5 min read

Tools of the fad, part II: kanban

Kanban Board
Kanban Board

What’s what

Kanban is a workload management method, a work “flow” that is supposed to organically induce a well-balanced collaboration and performant execution through its transparent processes.

The central point of the kanban method is its board, which is divided into vertical sections representing the lifecycle of a task. These sections can have different names, such as:

Backlog → Ready → In Progress → Done

If a team wanted to include other processes like testing, design reviews, quality checks, etc., they can add more (or fewer) sections.

Variations of the board may include swim lanes, horizontally dividing the board by grouping tasks according to arbitrary characteristics.

As widespread as Kanban is on the internet, there are many descriptions of it, confirming how subjectively people can absorb the same information. Or maybe that the original information has evolved and diverged in so many directions, that no one even remembers what it should actually be? Who knows :-)

One thing is certain, however: Kanban is popular, and becoming increasingly popular, against the principles that made it and even without the actual need for it.

Every single GTD and to-do app must now have a kanban board to present a team’s view for 1-person task management.

A devil in disguise

Wikipedia pinpoints the origin of kanban to a timeframe between 2004 and 2007, but there are rumours that it may be older than that.

First recorded kanban board. Cave painting circa 10,000 b.c.
First recorded kanban board. Cave painting circa 10,000 b.c.

For many people, Kanban did not materialise before the app called Trello emerged. Initially, it was a revelation:

Wow, my simple not-really-flat task list can now be represented by boxes inside other boxes! And I can rearrange all these boxes by dragging them on top of each other!

So cool, right? Not exactly.

  1. Firstly, my task-list has not been flat, but nested. Tasks had sub-tasks and sub-tasks had sub-sub-tasks and so on. Sure, Trello, and all the other kanban apps allow me to add sub-tasks to tasks, but they are now buried under a click.
  2. Secondly, when I complete my tasks, they (usually) remain on the board. I have to “archive” them or something.

These “problems” are typically handled by the apps, and are not that severe, but a person must give in and be completely assimilated by the Team so that any remnants of individuality are eradicated. Only then, they can become part of the board and be happily dragged and dropped across the board, with the rest of the “resources”.

Ultimately, kanban is a process that conflicts with the simple methodology of Getting Things Done (GTD), where an individual focuses on only the tasks that matter, one at a time. Where constantly looking at the big picture is a distraction, rather than a necessity. Where completed tasks disappear from the list, and are not just dragged a little to the right.

Maybe GTD could supplement the team’s kanban board? If someone duplicated all their tasks in another app, or on paper, that is, if one has the choice, and wants to use the right tool for the job, and, most importantly, has the time to do so.

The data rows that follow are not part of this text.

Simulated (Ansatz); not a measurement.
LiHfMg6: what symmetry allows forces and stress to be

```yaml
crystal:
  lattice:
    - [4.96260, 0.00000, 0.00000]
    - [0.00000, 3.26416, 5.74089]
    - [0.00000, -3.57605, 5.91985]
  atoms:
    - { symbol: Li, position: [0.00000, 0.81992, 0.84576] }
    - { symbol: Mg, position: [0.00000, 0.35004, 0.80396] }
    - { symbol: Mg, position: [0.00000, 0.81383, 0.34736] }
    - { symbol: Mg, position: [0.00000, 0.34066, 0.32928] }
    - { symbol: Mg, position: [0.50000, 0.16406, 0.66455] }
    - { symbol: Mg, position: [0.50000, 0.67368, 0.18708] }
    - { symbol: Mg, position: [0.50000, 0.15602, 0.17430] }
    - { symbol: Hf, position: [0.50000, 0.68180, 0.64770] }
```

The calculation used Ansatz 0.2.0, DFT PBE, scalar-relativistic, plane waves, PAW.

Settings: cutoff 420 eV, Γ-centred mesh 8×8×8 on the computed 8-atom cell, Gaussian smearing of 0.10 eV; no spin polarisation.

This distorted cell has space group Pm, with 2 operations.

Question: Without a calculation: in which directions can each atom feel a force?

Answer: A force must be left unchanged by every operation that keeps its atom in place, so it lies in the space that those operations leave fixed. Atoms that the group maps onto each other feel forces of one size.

A computerised version of the kanban board (as opposed to a whiteboard with a sloppily markered table and stickies full of undecipherable scribbles, that fall off quicker than your burn-down chart) provides a cleaner view, and additional features. We can get comments, attachments, links, and stats for the managers. And most importantly – filters. Without filters and tags, kanban would not scale. Teams with thousands of tasks would not be able to prioritise or even find anything (and with such high numbers of tasks/issues, they probably have more important problems than going through these tasks, anyway).

Kanban and ADD

The key to a successful day for anyone struggling to focus on boring, everyday tasks is clarity. That means removing anything that is not essential to that one single task.

In the case of a task manager, that means a list of tasks that is carefully planned each morning and executed throughout the day. Anything superfluous and the focus will be lost. That’s why Pomodoro and GTD work so well for hyperactive minds. Kanban, on the other hand, is a complete opposite. It shows you the all-in-one big picture. A big picture, which a well-organised person may need to see when planning a month, a week or maybe even a day. But not all the time.

And when tasks are completed, a GTD app would just remove them from the list. On kanban board – you just drag them to the right.

Where does it belong?

So, why is kanban so popular, you might ask.

For one, it jumped onto the Agile Development train and is still dragging along (hopefully, not for much longer).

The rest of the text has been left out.